The writ of certiorari brings up for review an award allowed under the Workmen’s Compensation act and affirmed by the Court of Common Pleas. The claimant is Edward A. Black. The prosecutor of the writ is Adam Black & Sons, Incorporated, a corporation, which incorporated with ten outstanding shares of stock, of which four were owned by the said Edward A. Black, four by his brother and one by each of their respective wives. Subsequently other shares were issued, some to the claimant, some to his aforesaid brother, some to a younger brother; but in what amounts or proportions does not appear. The business is about $150,000 per *443year in volume. At the time of the accident Black was the secretary and treasurer of the corporation, although the books were kept by a paid bookkeeper.
The workmen’s compensation bureau found that at the time of the accident the claimant was employed by the corporation, was paid a wage for his services and suffered an accident arising out of his employment. On appeal the Court of Common Pleas of the county of Hudson confirmed those findings. It is the policy of this court when two independent and distinct tribunals such as these have examined the facts and heard the testimony, a conclusion so reached ought not to be lightly disturbed by this court upon a mere inspection of the written word where there is ample support in the testimony for the conclusion so reached. Pearson v. Armstrong Cork Co., 6 N. J. Mis. R. 976; Mountain Ice Co. v. Durkin, Ibid. 1111.

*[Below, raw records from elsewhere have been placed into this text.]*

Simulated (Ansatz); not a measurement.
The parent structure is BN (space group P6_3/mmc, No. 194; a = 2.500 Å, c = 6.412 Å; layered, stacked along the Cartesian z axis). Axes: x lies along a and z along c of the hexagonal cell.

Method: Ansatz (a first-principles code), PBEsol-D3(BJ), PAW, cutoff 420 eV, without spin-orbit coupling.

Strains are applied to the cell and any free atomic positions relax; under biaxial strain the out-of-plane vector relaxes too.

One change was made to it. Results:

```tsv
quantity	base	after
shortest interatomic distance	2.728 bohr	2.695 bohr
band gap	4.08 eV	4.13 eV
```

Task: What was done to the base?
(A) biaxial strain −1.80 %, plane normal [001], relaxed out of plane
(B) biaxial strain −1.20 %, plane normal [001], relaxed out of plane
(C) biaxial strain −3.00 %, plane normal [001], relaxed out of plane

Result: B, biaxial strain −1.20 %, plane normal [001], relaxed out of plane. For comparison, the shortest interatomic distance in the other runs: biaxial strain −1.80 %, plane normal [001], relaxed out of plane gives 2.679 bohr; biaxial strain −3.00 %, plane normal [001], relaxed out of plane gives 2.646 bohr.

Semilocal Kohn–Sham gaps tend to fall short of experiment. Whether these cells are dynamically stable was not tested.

It convincingly appears that Black was regularly employed as the general shop foreman of the prosecutor in its business of building and repairing automobile bodies, and that from seven-thirty A. M. to five p. M. daily, he regularly worked in overalls in the shop, doing the same work as the remaining twenty-five or twenty-eight mechanics and that he drew a wage of $60 per week; also, that at the time of the accident he was repairing the tailboard of a truck, cutting a bolt with a hammer and chisel, in the course of which the bolt broke off and hit him in the eye, causing the permanent loss of the entire vision of that eye.
As to most of the facts there is no dispute. The point of controversy is as to Black’s status at the time of the injury, that is, whether or not he was an employe within the purview of the Workmen’s Compensation act, and, therefore, entitled to compensation. Prosecutor contends that there was no evidence to establish petitioner’s status as an employe.
The statute (2 Cum. Supp. Comp. Slat., pp. **236, 32-b) provides that “employer is declared to be synonymous with master, and includes persons, partnerships and corporations; employe is synonymous with servant, and includes all natural persons who perform service for another for financial con*444sideration * * Strictly speaking, the corporation in the instant case was the employer. It had an entity quite apart from that of any of its shareholders or officers. But there is a line of cases, amongst which is Bowne v. Bowne, 221 N. Y. 28; 116 N. E. Rep. 364, holding that a principal executive officer of a corporation is not an employe entitled to compensation for injuries received while assisting other employes in performing manual labor. This is not, however, to be understood as disbarring all officers of a corporation, regardless of the character of their actual services, from the benefit of compensation legislation; as is evidenced by the subsequent determinations of the New York Court of Appeals in Goldin v. Goldin Decorating Co., 247 N. Y. 603; 161 N. Y. Rep. 199, and Loonsk v. Loonsk Brothers Cleaning and Dyeing Works, 249 N. Y. 520; 164 N. Y. Rep. 568. Varying statutes, of course, give varying trends to court decisions in different jurisdictions. The editor of A. L. R. at page 377 of volume 25 reviews the field by observing that the mere fact that one is a stockholder, officer or director of a corporation does not necessarily preclude recovery for his injury or death as an employe of the company under Workmen’s Compensation acts. We think that the decision of the Supreme Court of Pennsylvania in Garville v. Bornot, 135 Atl. Rep. 652, though cited adversely by prosecutor, sustains this view.
The question appears to be novel in this state. England’s Executors v. Beatty, 41 N. J. Eq. 470, cited by prosecutor, does not, in our opinion, apply either as to law, facts or reasoning. We do not find, and think there cannot well be, at this stage of the jurisprudence on the subject, a hard and fast rule. An analysis of the facts of the instant case brings us to the conclusion that Black was an employe within the meaning of the statute, and that there is ample support in the testimony for the conclusion reached by the workmen’s compensation bureau and the Hudson Common Pleas.
The judgment below is affirmed, with costs.